The example above shows a case where this potentially confusing list does make sense. For each Sales Order show the Customer. For each of those customers show all of that Customer’s Sales Orders. So this shows you all of the Sales Orders for a Customer’s specific Sales Order.
Work around: none
You can change anything except the following in a report model, and existing reports should still run:
Entities: ID and Inheritance properties
Attributes:.ID, DataType, and IsAggregate properties, and entity membership
Roles: ID and Cardinality properties, entity membership, related role and its cardinality and entity membership.
Note that if you change attribute expressions, entity/attribute/role bindings, or the definitions of tables and columns in the DSV (e.g. by modifying a Named Query), you may get different results, but the reports will still run.
Obviously, you can organize and re-organize things in and out of folders as often as you want, and all your existing reports will still load and run just fine.
Also, if you want to "deprecate" a field, you can use the Hidden property to exclude it from the design-time experience in Report Builder. This will not affect existing reports.
Optional relationships are not handled properly in SSRS Report Models. You have a Customer table, and a Sales Order table. Some customers have placed orders, and others have not. There is an optional relationship between Customer and Sales Order.

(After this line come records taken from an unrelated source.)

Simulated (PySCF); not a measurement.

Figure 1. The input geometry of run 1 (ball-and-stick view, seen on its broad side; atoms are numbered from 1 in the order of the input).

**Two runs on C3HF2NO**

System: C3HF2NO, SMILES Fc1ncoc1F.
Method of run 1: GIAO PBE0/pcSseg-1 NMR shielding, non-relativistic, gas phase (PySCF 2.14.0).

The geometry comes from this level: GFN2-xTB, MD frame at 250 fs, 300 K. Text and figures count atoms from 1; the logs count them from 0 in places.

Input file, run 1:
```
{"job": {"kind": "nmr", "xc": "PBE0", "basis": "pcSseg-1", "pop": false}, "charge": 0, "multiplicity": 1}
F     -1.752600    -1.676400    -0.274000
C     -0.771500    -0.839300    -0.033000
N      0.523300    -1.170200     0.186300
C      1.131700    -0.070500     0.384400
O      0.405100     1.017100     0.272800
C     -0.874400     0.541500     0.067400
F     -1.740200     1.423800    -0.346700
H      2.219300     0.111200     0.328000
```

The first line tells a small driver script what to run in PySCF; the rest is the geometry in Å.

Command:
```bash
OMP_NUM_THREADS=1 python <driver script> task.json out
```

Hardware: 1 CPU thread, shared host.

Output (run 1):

The example below shows two customers and the number of orders each has placed. This is proper behavior – we wish to see all customers, and their order count.
Now we wish to change the report data set to show all customers, and the Sales Order ID for each order placed by the customer. We still wish to include customer who have not placed orders in our report.
By adding detail fields from the Sales Order table, we can see the outer join problem. We see each of the 4 orders for customer AW00000034, but customer AW00000032 is no longer included in the report.